Russia's arbitration court ruled that state-owned crude oil producer Rosneft was not obliged to repay almost $340 million in loans taken out by a unit of Yukos that it acquired after Yukos was forced into bankruptcy by authorities.
Once Russia's top crude producer, Yukos declared bankruptcy in 2006 after a multi billion-dollar back-tax claim from the state. Former Yukos owner and chief executive officer Mikhail Khodorkovsky is serving a prison sentence on fraud and tax evasion convictions. He is due to be released in 2016.
The court late last week deemed "null and void" loans that Yukos Capital, a former subsidiary of defunct oil firm Yukos, made to Yuganskneftegaz, the asset that was acquired by Rosneft as part of the Yukos bankruptcy proceedings.
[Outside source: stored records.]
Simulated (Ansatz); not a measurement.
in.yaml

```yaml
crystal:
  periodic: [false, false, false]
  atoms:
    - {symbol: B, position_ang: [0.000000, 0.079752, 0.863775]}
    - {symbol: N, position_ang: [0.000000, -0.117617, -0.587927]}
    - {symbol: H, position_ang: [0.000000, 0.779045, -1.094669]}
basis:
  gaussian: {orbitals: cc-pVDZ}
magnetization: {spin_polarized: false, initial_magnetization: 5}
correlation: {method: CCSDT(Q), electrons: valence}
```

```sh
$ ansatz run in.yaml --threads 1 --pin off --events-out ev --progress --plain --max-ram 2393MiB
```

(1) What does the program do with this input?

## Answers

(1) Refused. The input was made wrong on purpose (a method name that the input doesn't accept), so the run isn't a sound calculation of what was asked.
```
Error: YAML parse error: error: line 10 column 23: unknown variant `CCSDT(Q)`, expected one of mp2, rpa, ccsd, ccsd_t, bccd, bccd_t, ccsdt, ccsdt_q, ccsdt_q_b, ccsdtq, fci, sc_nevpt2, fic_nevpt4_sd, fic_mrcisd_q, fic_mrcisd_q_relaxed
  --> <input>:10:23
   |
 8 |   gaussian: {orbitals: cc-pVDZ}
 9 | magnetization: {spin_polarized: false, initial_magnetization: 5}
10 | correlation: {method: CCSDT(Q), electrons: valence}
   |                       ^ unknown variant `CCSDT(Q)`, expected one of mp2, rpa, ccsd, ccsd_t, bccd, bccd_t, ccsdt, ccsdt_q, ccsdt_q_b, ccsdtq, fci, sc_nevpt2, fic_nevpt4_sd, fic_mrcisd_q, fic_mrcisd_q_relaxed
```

"The verdict of the court of the first instance in Moscow … is hardly surprising given the track record it has in relation to cases featuring Yukos since 2004, which invariably results in judgments in favor of Rosneft, its shareholders or other state entities," said Claire Davidson, a spokeswoman for Yukos. "I am advised by our counsel that it is likely that an appeal will be filed."
A Rosneft spokesman declined immediate comments.
The case is related to loans Yukos Capital made to Yuganskneftegaz that were subsequently defaulted on. Yuganskneftegaz had been Yukos' principal production subsidiary, but it was acquired by state-run Rosneft.
Davidson also said that in a separate case, the Court of Appeal in London rejected Rosneft's attempts to obtain an order gagging a former Yukos group company from referring to a political campaign by the Russian state against Yukos and Khodorkovsky.
The ruling is a setback for Kremlin heavyweight and Rosneft's newly appointed head Igor Sechin, whom Khodorkovsky named as the man who masterminded the Kremlin's destruction of his Yukos business empire, which fell foul of Vladimir Putin during his first term as president.